In its decision in Ballcroft Estates Limited v Virk (VO) (2022) UKUT 0153 (LC) the Upper Tribunal (Lands Chamber) considered the valuation of a former Marks & Spencer store in Kidderminster and reviewed the difficulties involved with the analysis of rents in the current, poor, market conditions for large retail properties.
The appeal property was part of a former Marks & Spencer store in central Kidderminster. The appeal property comprised the basement and ground floors of the former store, which was itself a four-storey building. The property had become vacant when Marks & Spencer relocated to a new out-of-town development, and the property had been let to Pavers Ltd. The letting allowed Pavers to share up to 50% of the space with a discount retailer, Leading Labels Limited. There was also a tenancy at will to another retailer. The lease was of the entire building, but Pavers occupied only the ground and first floors.
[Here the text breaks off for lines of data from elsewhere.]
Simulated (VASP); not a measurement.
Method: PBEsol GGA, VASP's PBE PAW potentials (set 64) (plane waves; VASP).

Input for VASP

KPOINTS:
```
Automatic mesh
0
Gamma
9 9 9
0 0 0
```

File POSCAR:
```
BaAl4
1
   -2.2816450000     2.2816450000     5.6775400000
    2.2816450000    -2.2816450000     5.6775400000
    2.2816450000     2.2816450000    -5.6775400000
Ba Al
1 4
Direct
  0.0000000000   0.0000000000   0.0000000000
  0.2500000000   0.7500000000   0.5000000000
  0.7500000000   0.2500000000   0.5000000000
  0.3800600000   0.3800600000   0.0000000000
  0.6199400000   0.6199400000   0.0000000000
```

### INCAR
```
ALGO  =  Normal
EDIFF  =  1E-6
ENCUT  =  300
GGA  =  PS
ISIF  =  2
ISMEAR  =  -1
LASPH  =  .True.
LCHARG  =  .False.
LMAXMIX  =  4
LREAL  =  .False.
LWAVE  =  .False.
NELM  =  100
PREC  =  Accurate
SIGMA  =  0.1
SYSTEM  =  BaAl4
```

The assessment of the ground and first floors (the appeal hereditament occupied by Pavers) was rateable value £92,000. The landlord of the property (which was responsible for rates under the terms of the lease to Pavers) appealed against this figure to the Valuation Tribunal for England, which determined reduced assessment of rateable value £57,000. The landlord appealed further to the Upper Tribunal against that decision.
Before the Upper Tribunal, the landlord presented an analysis of the rent of the appeal building (only part of which formed the appeal hereditament) and contended that, after adjustment for the landlord’s liability for rates and insurance, the rent was negative and the rating assessment should be reduced to a nominal figure. The respondent valuation officer attached little weight to the letting of the appeal property, contending that too many adjustments were required to allow this to be considered as reliable rental evidence.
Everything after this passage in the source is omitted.